1

I'm working with RabbitMQ instances hosted at CloudAMQP. I'm calling the management API to get detailed queue statistics. About 1 in 10 calls to the API return invalid numbers.

The endpoint is /api/queues/[vhost]/[queue]?msg_rates_age=600&msg_rates_incr=30. I'm looking for average message rates at 30 second increments over a 10 minute span of time. Usually that returns valid data for the stats I'm interested in, e.g.

{
    "messages": 16,
    "consumers": 30,
    "message_stats": {
        "ack_details": {
            "avg_rate": 441
        },
        "publish_details": {
            "avg_rate": 441
        }
    }
}

But sometimes I get incorrect results for one or both "avg_rate" values, often 714676 or higher. If I then wait 15 seconds and call the same API again the numbers go back down to normal. There's no way the average over 10 minutes jumps by a multiple of 200 and then comes back down seconds later.

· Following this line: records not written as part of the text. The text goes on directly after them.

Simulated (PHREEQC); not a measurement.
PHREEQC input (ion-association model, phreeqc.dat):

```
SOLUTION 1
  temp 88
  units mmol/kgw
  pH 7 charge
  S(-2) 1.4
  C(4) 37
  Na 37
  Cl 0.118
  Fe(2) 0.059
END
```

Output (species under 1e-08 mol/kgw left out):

I haven't been able to reproduce the issue with a local install, only in production where the queue is always very busy. The data displayed on the admin web page always looks correct. Is there some other way to get the same stats accurately like the UI?

Matt S
  • 13,731
  • 4
  • 45
  • 70
  • Can you show the problem response that you are getting? My guess is that you're seeing a high "average rate" if the denominator is close to zero (keep in mind a rate always is a ratio of two numbers). I don't know what they're using here (1 second?) – theMayer Apr 05 '18 at 14:56
  • This might be something to poke to the bug tracker too, if it's reproducible. – theMayer Apr 05 '18 at 14:58
  • The response contains `"avg_rate": 714676` or similar for either value. There might be some calculation bug (like an overflow) in the RabbitMQ backend. I'm wondering if there are better parameters I can pass or if there's another data point I should be looking at. I thought the 30 second increment param would be good. – Matt S Apr 05 '18 at 15:00
  • The documentation is poor, but I am wondering if `msg_rates_incr` is actually in units of milliseconds? If so, that would explain this. Try setting it to 1000 and see what happens. – theMayer Apr 05 '18 at 15:02
  • @theMayer If I pass 30000 for incr the "avg_rate" field isn't returned at all. It returns "rate" of 0. I guess incr really is seconds and it knows it can't calculate with an increment larger than age. – Matt S Apr 05 '18 at 15:12
  • Even if you increase your age also? I'm just spitballing here. – theMayer Apr 05 '18 at 15:13
  • @theMayer Works but my avg_rate drops to 0 in my local env because it's over such a long span of time. BTW this is very hard to reproduce in my local but easy to see in my live environment where the queue is always very busy. I'm leaning toward reporting a bug or at least a ticket with CloudAMQP so they can see it. – Matt S Apr 05 '18 at 15:16
  • That makes sense. I wonder if there are better ways to go about getting this information overall (e.g. logging statistics via elasticsearch query) as opposed to this. I've honestly never thought about doing what you're doing. Usually this type of meta analysis is done in its own subsystem. – theMayer Apr 05 '18 at 15:18
  • Hey guys, do you have any update on this? I'm facing the same issue with statistics, and it's not only for queue statistic, for messages as well. – alxbxbx Nov 08 '18 at 10:34
  • @alxbxbx I never found a solution. Please post back if you figure it out! – Matt S Nov 08 '18 at 14:28

0 Answers0